Stress analysis on Social media
Resources
- Code: https://github.com/chiranthans23/stress-analysis-social-media
- Train and test data: dreaddit-train.csv, dreaddit-test.csv
- EDA report: report.html
Introduction
This is a work on Dreaddit dataset taken from one of the latest datasets on Kaggle which is created using data from 5 different Reddit communities. This is a slightly different problem as the length of the posts is larger than the usual tweets. Additionally, the data available for training is also not quite huge.
First look
This work doesn’t have an extensive EDA but just looks at the dataset - columns, amount of data available, missing values. This is done using Pandas profiling. Pandas profiling does very good Auto EDA and gives a myriad of information. Minimal data can also be seen by using the minimal
param.
Code: pre-processor.ipynb
Pre-processing
Firstly, few unnecessary columns such as the post_id, sentence_range are removed. Second, the subreddit category - categorical data - is OneHotEncoded. Helper functions are run on the text of posts to clean them. BERT base uncased tokenizer from 🤗 is used to tokenize the text data. Finally, the pre-processed data is written to file.
Code: pre-processor.ipynb
Model evaluation
Multiple models were used for evaluation - XGBoost, SVM, Random Forest, LightGBM, GBM, etc. cross_value_score
and 10-fold was used for evaluating the models. This roughly gave an idea of the weak and strong models. Deep learning models were not used mainly because of the small amount of data that’s available. For this section, I took help from this notebook.
Code: model.ipynb
Hyperparameter optimization
Models XGBoost, LGBM, and GBM which gave almost the same results were optimized. A beautiful framework Optuna was used for this. I have used 100 trials for optimization and the best parameters of each model are captured in different files. This is a time-consuming process, so using GPU will help in speeding up the process.

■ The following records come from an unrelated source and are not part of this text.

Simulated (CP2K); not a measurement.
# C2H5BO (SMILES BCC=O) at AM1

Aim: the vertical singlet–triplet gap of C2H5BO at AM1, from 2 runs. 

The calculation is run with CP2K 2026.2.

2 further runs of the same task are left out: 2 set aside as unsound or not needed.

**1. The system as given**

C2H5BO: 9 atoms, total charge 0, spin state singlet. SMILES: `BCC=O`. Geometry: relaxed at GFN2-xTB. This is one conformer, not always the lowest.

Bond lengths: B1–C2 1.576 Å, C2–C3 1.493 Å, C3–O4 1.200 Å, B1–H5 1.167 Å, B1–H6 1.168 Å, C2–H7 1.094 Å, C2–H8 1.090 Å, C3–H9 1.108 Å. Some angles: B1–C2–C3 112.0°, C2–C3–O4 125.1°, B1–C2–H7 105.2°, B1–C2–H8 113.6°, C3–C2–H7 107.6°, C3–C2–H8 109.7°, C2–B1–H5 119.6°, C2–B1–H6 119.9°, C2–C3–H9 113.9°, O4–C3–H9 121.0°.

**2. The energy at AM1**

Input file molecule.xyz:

Code: xgboost_optimization.ipynb, lgbm_optimization.ipynb, gbm_optimization.ipynb
Final model
The best parameters from the optimization step still resulted in an almost same overall score of all the above models. Hence, a stable model was built by ensembling the best XGBoost, LGBM, GBM models using a Voting classifier. This resulted in an F1 score of around 0.77.
Code: main.ipynb